Every Indian City in the World's Top 50 Hottest. The Grid Is Running on Coal.

The Clean Transition's Blind Spot: India's Grid Is Not Ready for the Summers It Is Already Experiencing

The convergence of climate stress and geopolitical supply shock is doing what policy documents never quite model — revealing where India's energy system actually breaks.

India's clean energy transition has a stress test, and it is happening right now. The simultaneous arrival of record-breaking heatwaves and a geopolitically induced LNG supply shock has driven coal-fired generation to levels above last year’s, not because policy has reversed, but because the infrastructure built to replace coal has not yet been built at the scale or speed that current demand requires. The gap between India's energy ambition and its energy reality has rarely been this visible.

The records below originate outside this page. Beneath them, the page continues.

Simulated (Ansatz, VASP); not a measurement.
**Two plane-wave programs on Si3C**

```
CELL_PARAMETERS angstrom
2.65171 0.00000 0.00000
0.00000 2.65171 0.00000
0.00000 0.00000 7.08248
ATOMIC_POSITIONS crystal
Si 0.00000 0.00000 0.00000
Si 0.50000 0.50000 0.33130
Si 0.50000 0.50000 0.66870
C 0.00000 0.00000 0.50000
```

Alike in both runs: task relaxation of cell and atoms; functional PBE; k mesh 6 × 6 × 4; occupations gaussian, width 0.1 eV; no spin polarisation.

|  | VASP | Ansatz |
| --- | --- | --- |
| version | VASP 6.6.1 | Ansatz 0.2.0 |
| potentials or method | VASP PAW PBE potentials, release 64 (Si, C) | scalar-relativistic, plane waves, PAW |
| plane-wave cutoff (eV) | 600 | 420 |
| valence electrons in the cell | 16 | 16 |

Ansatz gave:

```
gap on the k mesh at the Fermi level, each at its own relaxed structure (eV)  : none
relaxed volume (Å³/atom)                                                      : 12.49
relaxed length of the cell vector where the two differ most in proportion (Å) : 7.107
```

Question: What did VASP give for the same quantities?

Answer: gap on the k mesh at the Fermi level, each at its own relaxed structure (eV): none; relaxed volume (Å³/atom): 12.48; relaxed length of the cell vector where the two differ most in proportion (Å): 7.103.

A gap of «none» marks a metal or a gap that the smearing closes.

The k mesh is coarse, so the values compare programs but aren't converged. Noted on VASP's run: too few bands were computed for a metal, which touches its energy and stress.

The data is direct. Coal-fired power generation averaged 164.9 gigawatts in April 2026, up from 160.7 GW in the same month last year, per S&P Global Energy, a sequential monthly rise of 3.5%. Gas-based generation, which represents roughly 4% of installed capacity and runs predominantly on imported LNG, has collapsed in economic viability as Hormuz-related supply disruption pushed global LNG prices sharply higher. On April 27, all fifty of the world's hottest cities were located in India. Cooling demand is not a seasonal variable. It is becoming a structural load.

The driver is a collision of two independent shocks arriving at the same moment. The Iran war and the Strait of Hormuz disruption have removed approximately 20% of global LNG trade flows from accessible supply, according to Carbon Brief analysis, compressing India's gas generation options precisely as summer peak demand arrives. Meanwhile, El Niño conditions could drive coal-fired power generation up a further 10% year-on-year if they develop, per Kpler analyst estimates. Neither of these variables appears in India's standard energy planning scenarios.

Rajasthan, Gujarat, and central India, the states bearing the highest solar irradiation and the heaviest heatwave load simultaneously , illustrate the transition's structural irony. Renewable capacity exists and is growing. Battery storage, which would allow that renewable capacity to serve evening and overnight cooling demand, remains at roughly 5–5.5 GW nationally against a projected requirement of 16 GW for 2026–27 alone, per Central Electricity Authority data. The capacity is being built. It is not being built fast enough.

The friction is not political — it is architectural. India's transmission and distribution infrastructure was not designed for the load profile that climate change is now imposing. Grid curtailment risk is rising: Crisil Ratings estimates that over 35 GW of renewable capacity could face curtailment by FY27 as grid absorption capacity lags installation rates. The problem is not generation. It is the system's ability to move and store power where and when it is needed.

The forward consequence extends well beyond this summer. India's peak electricity demand is structurally repricing upward with each successive heatwave, compressing the window available to complete the storage and transmission buildout before coal dependency reasserts itself systemically. For infrastructure investors, the signal is unambiguous: storage and grid assets are undersupplied relative to both current need and forward demand. For industrial operators with significant power costs, energy procurement strategy can no longer assume grid reliability as a constant. The transition is underway. The infrastructure to complete it is running several years behind the climate that is now demanding it.